I was sad to learn of science fiction author Ray Bradbury’s death on June 5th at the age of 91. In my youth, I read a number of his stories. His short story collections The Illustrated Man and The Martian Chronicles are both in my personal library, and I discovered numerous others of his tales in various sci-fi anthology books. In addition, I frequently watched The Ray Bradbury Theater, which adapted his short stories for television. And I enjoyed reprints of the EC Comics’ adaptations of his writings which were featured in the pages of their famed science fiction and horror titles.
What really made Bradbury’s work stand out for me was that he so deftly blended science fiction with horror. In his stories, the wonders of the infinite universe stood side-by-side with the darkest of primal terrors. Bradbury’s prose could be incredibly poetic. Yet, at the same time, there was a certain disquiet to his writing. The forlorn searching of the sea serpent for another of its kind in “The Fog Horn,” the cruelty that children can exhibit towards one another in “All Summer in a Day,” the descent of the human mind into madness in “The Long Rain;” the stories of Bradbury were often imbued with a sense of palpable anxiety.

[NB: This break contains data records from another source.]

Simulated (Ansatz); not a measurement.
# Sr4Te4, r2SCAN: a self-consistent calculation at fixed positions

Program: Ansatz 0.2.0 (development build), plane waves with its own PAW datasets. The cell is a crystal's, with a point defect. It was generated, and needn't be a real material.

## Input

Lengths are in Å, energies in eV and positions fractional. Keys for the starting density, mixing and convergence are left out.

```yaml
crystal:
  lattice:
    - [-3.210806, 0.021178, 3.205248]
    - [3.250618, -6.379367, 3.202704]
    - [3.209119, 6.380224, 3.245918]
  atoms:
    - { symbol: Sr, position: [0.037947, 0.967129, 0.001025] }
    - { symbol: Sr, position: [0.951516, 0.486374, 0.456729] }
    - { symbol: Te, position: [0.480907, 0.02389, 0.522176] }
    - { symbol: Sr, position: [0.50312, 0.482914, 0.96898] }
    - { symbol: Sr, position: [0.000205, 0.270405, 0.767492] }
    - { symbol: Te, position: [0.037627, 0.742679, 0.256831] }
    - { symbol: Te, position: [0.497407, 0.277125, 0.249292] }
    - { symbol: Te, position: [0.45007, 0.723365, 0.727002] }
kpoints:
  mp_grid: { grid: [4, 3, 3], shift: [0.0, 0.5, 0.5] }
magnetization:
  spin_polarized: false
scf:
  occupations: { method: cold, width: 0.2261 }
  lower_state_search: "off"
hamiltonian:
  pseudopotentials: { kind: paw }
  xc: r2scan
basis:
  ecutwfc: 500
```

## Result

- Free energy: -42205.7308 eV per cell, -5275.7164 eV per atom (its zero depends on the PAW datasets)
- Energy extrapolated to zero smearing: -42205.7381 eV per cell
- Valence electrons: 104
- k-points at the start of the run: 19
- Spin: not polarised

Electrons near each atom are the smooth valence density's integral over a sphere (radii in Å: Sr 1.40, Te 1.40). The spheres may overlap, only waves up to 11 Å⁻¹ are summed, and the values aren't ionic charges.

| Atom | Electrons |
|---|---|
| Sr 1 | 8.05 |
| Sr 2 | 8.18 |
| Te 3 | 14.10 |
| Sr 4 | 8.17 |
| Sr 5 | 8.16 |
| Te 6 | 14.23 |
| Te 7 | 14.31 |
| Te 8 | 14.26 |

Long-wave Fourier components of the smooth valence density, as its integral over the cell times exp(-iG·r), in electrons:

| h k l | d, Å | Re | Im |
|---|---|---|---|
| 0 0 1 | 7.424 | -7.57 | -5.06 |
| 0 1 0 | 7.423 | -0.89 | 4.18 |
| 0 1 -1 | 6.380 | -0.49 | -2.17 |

There are certain specific stories that Bradbury penned that stand out in my mind. Foremost among them is “A Sound of Thunder,” one of the most brilliant and revolutionary examinations of the theory of time travel, framed around a safari to hunt dinosaurs. The idea that one single minute action could reverberate through the ages was astounding to me. As Bradbury wrote,
“It fell to the floor, an exquisite thing, a small thing that could upset balances and knock down a line of small dominos and then big dominos and then gigantic dominos, all through the years across Time.”
It was my introduction to what I now recognize as the Butterfly Effect, in this case quite literally. And the ending was unremittingly bleak.
(“A Sound of Thunder” was one of the Bradbury stories adapted by EC Comics. Illustrated by the legendary Al Williamson, it appeared in Weird Science-Fantasy #25, cover dated September 1954. In 1993, Topps Comics reprinted the Williamson adaptation in the first issue of the short-lived Ray Bradbury Comics anthology series. That comic also contained a brand-new adaptation, with beautiful artwork by Richard Corben. It’s interesting to compare the two versions, and see the narrative decisions each artist made in translating the story from prose to sequential illustration.)
“The Veldt” was written in 1950, and in retrospect is probably one of the first short stories to postulate virtual reality. Bradbury sees this technological development not as a positive one, but something with effects akin to an addictive drug, complete with isolation from the rest of humanity. This is demonstrated through Peter and Wendy, two children who spend all of their time within their telepathic “nursery,” to the exclusion of all else. The ending is, once again, an especially grim one.
One of the most frightening stories I read when I was younger had to be “Mars is Heaven” (re-titled “The Third Expedition” in The Martian Chronicles). An expedition to Mars arrives on the Red Planet to find what appears to be a pastoral early-20th Century small town populated by the deceased relatives of the rocket ship crew. The astronauts are quickly pulled in by this seeming paradise. But obviously all is not as it appears. Bradbury effectively ratchets up the suspense as the story progresses. It climaxes in something horrible happening to the crew, and Bradbury leaves it ambiguous exactly what has taken place. He must have realized that the unknown is often much more terrifying than what we do see. Certainly my young mind filled in all sorts of nightmarish possibilities trying to figure out what horrific fate had befallen the astronauts.
Not a stand-alone story as such was the framing device for The Illustrated Man collection. I found it especially effective, the concept that a man had been covered from neck to toe in mystical tattoos, and that the lines of ink come alive to reveal events of the past, present and future, of our world and many others. It was an interesting method of linking together the disparate short stories collected in the volume. And in the denouement of the collection, Bradbury returns to the tattooed man and the narrator, offering a chilling moment of disquiet.
Despite his recent illness, Bradbury was active as a writer up until the end. He contributed an essay, “Take Me Home,” to the recent science fiction themed issue of The New Yorker, which was topped off by a charming cover illustrated by Daniel Clowes. In his essay, Bradbury reflects on his childhood, and the influences that led him to write some of his stories. An idyllic piece, it was a lovely way to cap off a brilliant career that spanned seven decades. It is certainly a fitting tribute to the man and his work.